Pope Francis has warned the media to stop spreading false information. Or as the media reported it, “World’s Top Rabbi Says ‘Keep Up the Good Work!’”

Donald Trump said he has asked President Obama to help recommend some of his appointments. Obama said fine, and recommended Hillary Clinton for president.

Donald Trump has been named Time magazine’s Person of the Year. When he found out, Trump said, “That’s all I ever really wanted,” and then he quit public life, never to be heard from again.

A fraternity at Hofstra University is in trouble for a hazing ritual that included putting hot sauce on a pledge’s genitals. The hot sauce was so hot that the guy is now pledging a sorority.


The Late Late Show With James Corden
Wednesday Night, December 7

Ladies and gentlemen, he did it. He won again. Donald Trump has just been named Time magazine’s Person of the Year for 2016. The shocking thing about this is that Time magazine thinks Trump is a person.

The editors of Time magazine voted to make Donald Trump Person of the Year, although to be fair, 2.7 million more editors voted for Hillary Clinton, but the editors from Florida get more votes than editors from Rhode Island. It’s complicated.

Time’s Person of the Year is quite an honor, unless you are named in the year when Zika broke out; the Earth was the hottest it has ever been; Muhammad Ali, Prince, and David Bowie died; Syria exploded; Brexit happened; and oh, Donald Trump was elected president. Congratulations! You are the face of the worst year ever.


 
The Late Show With Stephen Colbert
Thursday Night, December 1

With roughly seven weeks until he takes office, President-elect Donald Trump still has a few things he’s researching. Needs to figure out, like, “What does a president do?”

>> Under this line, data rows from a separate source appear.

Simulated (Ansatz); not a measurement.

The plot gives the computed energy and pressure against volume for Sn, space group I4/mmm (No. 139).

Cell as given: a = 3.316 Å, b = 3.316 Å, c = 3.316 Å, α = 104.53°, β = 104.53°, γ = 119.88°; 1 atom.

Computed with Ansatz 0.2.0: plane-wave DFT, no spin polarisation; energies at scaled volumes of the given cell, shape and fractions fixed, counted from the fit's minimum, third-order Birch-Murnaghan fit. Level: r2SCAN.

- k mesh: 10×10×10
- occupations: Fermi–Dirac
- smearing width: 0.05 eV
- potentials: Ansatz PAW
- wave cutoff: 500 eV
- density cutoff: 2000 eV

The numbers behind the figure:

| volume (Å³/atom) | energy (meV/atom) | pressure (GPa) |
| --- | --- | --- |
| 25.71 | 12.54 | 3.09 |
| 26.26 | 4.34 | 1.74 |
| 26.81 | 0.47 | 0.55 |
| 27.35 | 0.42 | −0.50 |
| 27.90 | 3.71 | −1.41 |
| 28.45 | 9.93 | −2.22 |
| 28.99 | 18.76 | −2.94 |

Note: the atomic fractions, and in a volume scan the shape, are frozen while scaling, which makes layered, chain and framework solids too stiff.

And now we know he knows it’s not going to be that easy, because Trump surrogate and flesh snowman Newt Gingrich recently told USA Today that he talked to Trump about his new responsibilities as president and, according to Gingrich, Trump said, “This is really a bigger job than I thought.”

What do you know? Being leader of the free world is a bit harder than filming a reality show in your apartment. The bad news is, starting Jan. 20, Donald Trump can send unlockable mass text messages to the entire nation. Yes, President Trump will be able to send text messages to every phone in the nation.

The only person I would trust less with this technology is Anthony Weiner.

One recent study found that owning a cat could make you more into bondage — whereas owning a dog could make you more into “doing it” while a stranger sits in the corner and occasionally barks when he thinks you’re hurting each other.

 
 
 

The Tonight Show With Jimmy Fallon
  Wednesday Night, December 7

On the “Today” show this morning, Time magazine announced that Donald Trump is the Person of the Year. Then Al Roker said, “Now let’s check out the protests happening in YOUR neck of the woods!”

There are reports that Trump will be getting a Goldendoodle puppy when he takes office. To teach it how to beg and roll over, they actually brought in Mitt Romney.

A real estate agency that sells apartments inside Trump Tower is advertising the new 24-hour presence of Secret Service agents as a, quote, “new amenity.” While they’re advertising the eggs that hit your windows as “free grocery delivery.”

Yesterday, Chinese state media called Donald Trump a “diplomatic rookie” who has an “inability to keep his mouth shut.” Or as Trump reported it, “They just called me young and outgoing! Thank you CHY-na!”

 Starbucks is planning to open Italian bakeries in New York City and Chicago that will serve pizza. Good, because if there’s anywhere you can’t get a good slice of pizza, it’s NEW YORK CITY AND CHICAGO.


Jimmy Kimmel Live!
Wednesday Night, December 7

Time magazine has named their Person of the Year. It’s none other than President-elect Donald Trump. He is the Person of the Year. Which is a big deal because this might be one of our last years.

Trump won in spite of losing in Time’s online poll to Hillary Clinton. Can she win anything? Really, Hillary’s now just hoping to win a mug that says “World’s Best Grandma.”

 I do want to distinguish, it doesn’t necessarily mean BEST Person of the Year, it’s just Person of the Year, although don’t tell Donald Trump that.

He did interviews about this, he said it was a very, very great honor and Time is a very important magazine. I think he’s more excited about this than being president, to be honest.

Some of the people of the year include Gandhi, Stalin, Churchill, Nixon, Putin, Obama, and Hitler.

So Trump is definitely fitting in there — you decide where he fits in for yourself. So anyway, congratulations to Donald Trump, and to the photographer who got him to sit still and not tweet for 30 seconds. That’s the guy who should be Person of the Year this year.
  

 
                                
 
    Late Night With Seth Meyers
  Wednesday Night, December 7

Donald Trump was named Time magazine’s 2016 Person of the Year this morning. While Hillary Clinton was named runner-up. And when she heard, Hillary hiked so far into the woods, she’s now living with Bran Stark.

Donald Trump is reportedly considering arriving at his inauguration by helicopter, and so is Chris Christie. “Take me with you! I can’t go back to New Jersey!”

Former Trump campaign manager Corey Lewandowski said today that Donald Trump’s presidency will make it OK for people to say “Merry Christmas” again. Corey, we’ve always been allowed to say “Merry Christmas,” it’s just no one says it to you.

Donald Trump said today that he doesn’t believe that Russia interfered with his election in any way. Well, technically all he said was, “Nyet.”